LAST week, George Bush suddenly lost his voice. Three days later, Harvard Business Review found fault with its etherized editorial scissors. Here is a tale of two women who took a tumble, landed on their feet, and just can’t stop smiling! Nor loving!
Communication control freak Karen Hughes, 45, the most powerful woman ever in the history of the White House, is leaving Bush, her universe, for another man — make it two: husband, 63, and son, 15. The dysfunctional duo are the odd balls inside Washington DC’s toploftical beltway and want badly to return home to simple Texas.
The editor of Harvard Business Review, Suzy Wetlaufer, 42, falling incurably in love with her interviewee, the then CEO of General Electric, Jack Welch, 66, has invited a revolt in her newsroom and a whole editorial in The New York Times. She has finally packed up her career for lover-boy, to shack together and live happily ever after: “he wants to make me the next Mrs Jack Welch,” she gushed to her gossip-guzzling staffers.
Jack, mind you, is a married man, whose foxiness has certainly rubbed off on Jane, his wife of 13 years, who, aware of the steamy romance between hubby and the editor (she would be eavesdropping on another phone line), blew the whistle on Suzy to her employers at Harvard, and later pulled the plug on their marriage and sued for divorce, demanding her share of $480 million alimony. Not bad, eh?
Two things come to mind right away. First, how come old geysers like Jack Welch, Bill Clinton, media magnate Rupert Murdoch, actor (late) Anthony Quinn and millionaire developer Donald Trump discard their wives to take up with younger women? Their marriage — where wives like Senator Hillary Clinton accept the husband’s infidelity, putting it to a lustful libido — reputation, careers and public image remain intact. (Hoary Pakistani males, by the way, may have broken the American record in marrying/mating young pretty things.)

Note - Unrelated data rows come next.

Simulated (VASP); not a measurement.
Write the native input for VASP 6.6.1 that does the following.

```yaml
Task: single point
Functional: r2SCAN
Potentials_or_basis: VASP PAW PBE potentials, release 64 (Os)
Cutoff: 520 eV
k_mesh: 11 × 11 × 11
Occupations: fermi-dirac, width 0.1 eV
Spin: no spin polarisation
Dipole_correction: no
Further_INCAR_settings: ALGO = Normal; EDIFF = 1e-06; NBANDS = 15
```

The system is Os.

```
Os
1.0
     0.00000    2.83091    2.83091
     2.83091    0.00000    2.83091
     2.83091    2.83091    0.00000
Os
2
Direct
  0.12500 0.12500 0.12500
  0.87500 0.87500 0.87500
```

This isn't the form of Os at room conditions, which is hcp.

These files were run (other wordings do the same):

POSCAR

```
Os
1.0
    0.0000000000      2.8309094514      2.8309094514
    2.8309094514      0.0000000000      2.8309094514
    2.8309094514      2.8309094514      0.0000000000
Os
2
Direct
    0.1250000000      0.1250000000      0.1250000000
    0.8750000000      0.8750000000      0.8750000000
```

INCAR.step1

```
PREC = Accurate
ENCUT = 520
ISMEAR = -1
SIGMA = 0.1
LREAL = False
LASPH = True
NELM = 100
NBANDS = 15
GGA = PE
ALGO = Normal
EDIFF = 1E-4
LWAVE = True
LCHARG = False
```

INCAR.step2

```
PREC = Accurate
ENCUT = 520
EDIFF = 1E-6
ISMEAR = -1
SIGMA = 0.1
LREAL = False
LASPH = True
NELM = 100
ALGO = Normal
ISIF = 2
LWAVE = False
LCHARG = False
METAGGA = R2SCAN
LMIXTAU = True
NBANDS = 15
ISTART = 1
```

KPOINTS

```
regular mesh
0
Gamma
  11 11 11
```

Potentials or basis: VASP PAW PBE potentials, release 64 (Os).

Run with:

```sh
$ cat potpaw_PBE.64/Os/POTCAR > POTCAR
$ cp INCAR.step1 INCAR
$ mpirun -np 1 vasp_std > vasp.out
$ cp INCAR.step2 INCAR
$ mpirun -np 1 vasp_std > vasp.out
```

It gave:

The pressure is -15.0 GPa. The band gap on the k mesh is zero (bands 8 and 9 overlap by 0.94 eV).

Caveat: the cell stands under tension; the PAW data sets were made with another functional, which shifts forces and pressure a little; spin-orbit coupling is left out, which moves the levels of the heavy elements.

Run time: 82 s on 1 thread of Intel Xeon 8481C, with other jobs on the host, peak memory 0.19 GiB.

Second, the playing field for women, far from being even, forces them to make tough choices. Unlike men, they can’t have their cake and eat it too. Steely Karen Hughes, White House speech writer, strategist and advisor, says, “I only hear his (Bush’s) voice in my head” and often “we finish each other’s sentences”. She is walking away from power just because she wants to do a proper job as a mother and a wife! Ever heard of a father making such a sacrifice?
Now consider Suzy’s fall from grace. Just one interview with Jack — the dynamo credited with making General Electric the world’s largest manufacturing, technology, and service company, with revenue of over $100 million — and Suzy, 24 years his junior, fell in love with him. With two Harvard degrees and a $277,000-a-year job, who teaches Sunday School every week, and works out five times a week, is Suzy a man-magnate, a homewrecker or a role model?
But wait, here’s more. Suzy has paid a heavy price for mixing pleasure with business. She has alleged that she also had a relationship with a 22-year-old staff member, and alienated her staffers when she tried to get a raise for him who was living in the basement of her home, and was also doing work at the Harvard Business Review. This revelation added to her being sacked by Harvard last week.
“What’s the big deal, this woman has four kids, and she now wants to marry and settle down,” ask many Americans who are these days pushing a theory that home and family come first for these powerhouses! Author Sylvia Ann Hewlett’s book, Creating a Life: Professional Women and the Quest for Children, comes as somewhat of a cipher for the obsolescent feminists still ramming their heads into the glass ceiling that keeps them from reaching the top.
When it comes to having a high-powered career and a family, the painful truth is that women in the United States don’t “have it all”. At midlife, a third of American successful women — a category that includes high wage earners across a variety of professions — do not have children. For many, this is not a conscious choice: Indeed, most yearn for motherhood. So finds Harvard-trained economist Sylvia Ann Hewlett.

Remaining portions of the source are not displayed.